The authors have run their upgraded simulation on a specific computer setup (using "electro-quenched" approximation, which means they included the light effects but temporarily ignored the heavy "sea" of virtual particles).

• The Result: They successfully reconstructed the "Leptonic" and "Factorizable" parts of the decay.
• The Visuals: The paper includes graphs (Figures 1 and 2) that look like noisy static turning into a clear signal. The "red dot" on the graphs represents the sweet spot where their mathematical filter works best, showing that the simulation is stable and reliable.

Why Does This Matter?

If they can finish the job (solving the "Messy Interaction" team and perfecting the math), they will have a First-Principles calculation of the Tau decay rate.

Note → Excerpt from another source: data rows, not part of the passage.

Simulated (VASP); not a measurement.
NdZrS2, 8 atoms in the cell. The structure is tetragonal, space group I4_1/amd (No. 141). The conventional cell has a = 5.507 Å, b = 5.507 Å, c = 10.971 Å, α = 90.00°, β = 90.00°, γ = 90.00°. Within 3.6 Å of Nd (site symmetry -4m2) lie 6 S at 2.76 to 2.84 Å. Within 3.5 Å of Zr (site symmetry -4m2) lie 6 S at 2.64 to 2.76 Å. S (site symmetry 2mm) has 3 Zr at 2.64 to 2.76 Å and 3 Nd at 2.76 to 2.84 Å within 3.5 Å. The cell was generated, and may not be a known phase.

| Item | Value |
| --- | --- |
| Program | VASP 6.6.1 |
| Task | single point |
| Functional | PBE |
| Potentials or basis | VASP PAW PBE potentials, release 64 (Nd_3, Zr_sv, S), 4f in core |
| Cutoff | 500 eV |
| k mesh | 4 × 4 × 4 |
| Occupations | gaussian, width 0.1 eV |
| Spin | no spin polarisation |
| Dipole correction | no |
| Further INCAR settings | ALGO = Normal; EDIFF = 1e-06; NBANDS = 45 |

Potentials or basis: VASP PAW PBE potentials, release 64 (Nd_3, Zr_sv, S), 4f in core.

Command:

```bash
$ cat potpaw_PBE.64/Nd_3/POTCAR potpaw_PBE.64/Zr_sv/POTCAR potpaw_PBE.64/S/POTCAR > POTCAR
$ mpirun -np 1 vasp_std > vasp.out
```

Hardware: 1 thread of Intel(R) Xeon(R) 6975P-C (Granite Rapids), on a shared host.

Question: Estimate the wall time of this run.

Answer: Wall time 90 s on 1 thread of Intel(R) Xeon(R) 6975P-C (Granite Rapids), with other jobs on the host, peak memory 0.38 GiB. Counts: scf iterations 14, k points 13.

This is a "Holy Grail" moment for physics because:

1. It will tell us if the "3-sigma tension" (the disagreement between simulation and reality) was just a mistake in the old, simple simulation, or if it points to New Physics (something we don't know about yet).
2. It will give us a precise value for $|V_{us}|$, helping us understand why the universe has the specific mix of matter it does.

In summary: This paper is the blueprint for upgrading a blurry, black-and-white simulation of the universe into a high-definition, color 3D movie. They have successfully rendered the background and the main characters; now they just need to render the complex interactions between them to see the full picture.

Technical Summary

1. Problem Statement

The paper addresses the need for a first-principles determination of inclusive hadronic $\tau$ lepton decay rates within the full Standard Model framework, specifically including QCD+QED (Quantum Chromodynamics plus Quantum Electrodynamics).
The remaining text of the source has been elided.